Category: Bridges

  • The Mon

    Looking east up the Monongahela River from Mount Washington.

  • Sun and Shade

    Patterns of sun and shade on the rocks in the middle of Saw Mill Run, Seldom Seen, with a railroad bridge in the background.

  • Construction on the Rachel Carson Bridge

    The Ninth Street or Rachel Carson Bridge is closed for construction for a while. Here we see it in early-morning light.

  • Panhandle Bridge

    An outbound Blue Line car heads toward Station Square on the Panhandle Bridge, an old railroad bridge repurposed, along with the railroad tunnel under downtown, for the subway in the 1980s.

  • Hot Metal Bridge

    This rehabilitated pair of bridges gets its name from the fact that the downstream span was used to transport hot metal across the river between the two sections of the giant J&L steel plant. The upstream span (which technically used to be the Monongahela Connecting Railroad Bridge) is now open to automobile traffic; the downstream span is reserved for bicycles.

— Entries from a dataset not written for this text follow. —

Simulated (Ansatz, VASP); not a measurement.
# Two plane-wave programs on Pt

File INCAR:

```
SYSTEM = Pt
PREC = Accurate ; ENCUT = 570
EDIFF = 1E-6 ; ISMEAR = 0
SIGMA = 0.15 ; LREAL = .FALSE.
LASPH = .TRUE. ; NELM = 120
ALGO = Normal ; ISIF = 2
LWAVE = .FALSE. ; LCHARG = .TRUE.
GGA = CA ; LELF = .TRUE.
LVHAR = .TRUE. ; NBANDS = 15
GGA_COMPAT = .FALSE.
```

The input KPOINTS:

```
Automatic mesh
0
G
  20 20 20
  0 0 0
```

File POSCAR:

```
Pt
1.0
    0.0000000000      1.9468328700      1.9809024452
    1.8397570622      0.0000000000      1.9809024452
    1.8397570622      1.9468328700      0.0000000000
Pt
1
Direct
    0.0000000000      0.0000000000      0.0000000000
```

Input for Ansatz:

    Although official records spell this “Hot Metal Bridge,” it is always pronounced “Hotmetal Bridge,” with the accent on the first syllable.

  • Fort Pitt Bridge from Liberty Avenue

    With bonus abstract sculpture and cloud of steam from the infernal regions.

  • Sixth Street Bridge in Early-Morning Sun

    The Roberto Clemente or Sixth Street Bridge is bathed in early-morning sunshine, as seen from the dimness of still-unilluminated Sixth Street downtown.

  • Birmingham Bridge

    This is a lot of bridge for its location. It was originally meant to carry an expressway that would connect Oakland with the South Hills, merrily destroying huge tracts of city along the way. Fortunately this is the only part of it that was built. In the picture below you can see, in the lower right corner, the stub of an entrance ramp that was never completed.

  • Roberto Clemente Bridge

    The Sixth Street or Roberto Clemente Bridge, looking toward the North Side, in glorious black and white.

  • Skyline and Sixteenth Street Bridge

    From the shore of the Allegheny. The immensity of the U. S. Steel Tower is particularly obvious from this angle.

    Camera: Konica-Minolta DiMAGE Z3.